For the Tag Heuer Porsche Formula E team, small groups of highly experienced IT people head to the races. Just a single member of the team is responsible for operating and building up the network. In order for that team member to be successful, the company focuses on the depth of the products it uses to enable simplicity.
Before engines start
The first electric-powered car race took place on the grounds of the Olympic Park in Beijing in 2014, according to The ABB Fia Formula E World Championship organization. In its ninth season, the carbon net zero certified racing series operates worldwide.
Formula E races are typically held in nine different sites, including Mexico City and Cape Town, South Africa, on non-permanent racetracks. Sometimes tracks run on streets close to the city’s center, allowing spectators easy access to watch.

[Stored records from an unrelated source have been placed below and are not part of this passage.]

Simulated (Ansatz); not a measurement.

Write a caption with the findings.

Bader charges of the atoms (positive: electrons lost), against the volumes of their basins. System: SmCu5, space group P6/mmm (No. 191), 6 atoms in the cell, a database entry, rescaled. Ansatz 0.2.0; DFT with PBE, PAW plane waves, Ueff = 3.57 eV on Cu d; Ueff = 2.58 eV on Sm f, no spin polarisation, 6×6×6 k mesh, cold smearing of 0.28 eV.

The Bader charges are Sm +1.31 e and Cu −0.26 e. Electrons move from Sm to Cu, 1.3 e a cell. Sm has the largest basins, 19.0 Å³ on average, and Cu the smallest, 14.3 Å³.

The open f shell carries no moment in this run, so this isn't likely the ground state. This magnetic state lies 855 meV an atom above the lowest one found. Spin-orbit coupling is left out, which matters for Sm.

“Non-permanent race tracks means there is no infrastructure at all [when] we arrive,” Kurz said. “You need to build up the whole infrastructure and all that within one or two days.”
Porsche’s IT team arrives at the same time as the rest of the team, creating another challenging element to operations.
“They are asking how long it takes until they’re online, and we are building it up in parallel,” Kurz said. “We still can prepare some things by using a VPN, for instance.”
As soon as the network is ready, the rest of the team is able to begin full operations, but that’s not where IT’s responsibilities end. Data is a large part of the overall strategy for the team.
Back at headquarters, engineers analyze data gathered from the vehicle during the race to send back to the team on the ground to improve strategies and execute on the findings, Kurz said.
“It’s very data intense and it needs to be transferred back and forth through the wide area network, not just locally at the racetrack,” Kurz said.
To ensure this transfer goes smoothly, real-time communication is key. The team operates on a proprietary format to ensure quality of service and create a loop of information between the engineers at the headquarters, the team on the ground and the driver in the car.
“All the data we’re collecting are fetched into huge calculation models and mathematical models and by doing so we try to find better setups, better strategies,” Kurz said. "Especially the energy strategy in Formula E is crucial."
The Tag Heuer Porsche Formula E team currently sits on the top of the season leaderboard with seven podium appearances and four wins so far in the 2022-2023 season, according to the ABB Fia Formula E World Championship organization. The sport's 13th of 16 total rounds begins July 15 in Rome.